Baseline (uncoated) flows varied by a factor of two (12.1 to 23.5 SLPM/m2) between
the two batches of block used for coatings testing that came from a North Carolina
manufacturer; these varied by an order of magnitude from blocks received later from a
Minnesota manufacturer (1.8 SLPM/m2). This large variation found in a small sampling
of blocks is significant not only in the potential impact on coating performance, but more
significantly that specification of blocks with low air permeability for new construction
of substructures could greatly reduce soil gas entry, even if left uncoated.
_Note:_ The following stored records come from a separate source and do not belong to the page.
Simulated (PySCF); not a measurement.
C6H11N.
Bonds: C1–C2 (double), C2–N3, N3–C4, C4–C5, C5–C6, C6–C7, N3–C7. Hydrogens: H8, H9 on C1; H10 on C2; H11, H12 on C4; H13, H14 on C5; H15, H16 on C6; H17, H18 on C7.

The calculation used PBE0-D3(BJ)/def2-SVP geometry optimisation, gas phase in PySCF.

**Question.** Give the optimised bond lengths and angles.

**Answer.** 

INTRODUCTION - Pressure driven transport of soil gas carrying radon is believed to be
the major entry mechanism for indoor radon. For houses with basements that have been
mitigated as part of the EPA's research program, the perimeter crack where the floor slab
meets the basement walls has often been considered the primary entry route. Generally,
sound poured concrete has not been found to offer a significant entry route, even with
typical hairline cracks. Therefore, coating poured concrete as part of a radon mitigation
effort is not considered worthwhile when working toward a guideline of 4 pCi/L,
Basement walls built of hollow concrete masonry units (CMUs) have always been suspect,
and mitigation has sometimes included some work with this type of wall. The surfaces
of these walls have been known to be an entry route, but given less treatment since other
mitigation techniques such as active (fan driven) suction on the soil side of the
substructure/soil interface have been developed to often be effective in achieving a 4
pCi/L guideline. Active systems are often powerful enough to extend their suction into
the core of the CMU wall, effectively reversing the premitigation condition of the
basement air; typically being the suction side of a slight pressure on the order of -3 to -
5 Pa. Efforts to quantify the CMU wall source term is not commonly included in radon
mitigation work to date. When quantified, it was found to contribute up to
approximately 20% (1). Reports of the effectiveness of painting the surface of CMU walls
have been mixed, with success credited to the treatment by some mitigators and no
benefit even after thorough treatment with expensive paints by others. The recent
development of the long term goal of ambient radon concentration supports more effort
toward the more common houses, those with a premitigation level of 2 pCi/L or less.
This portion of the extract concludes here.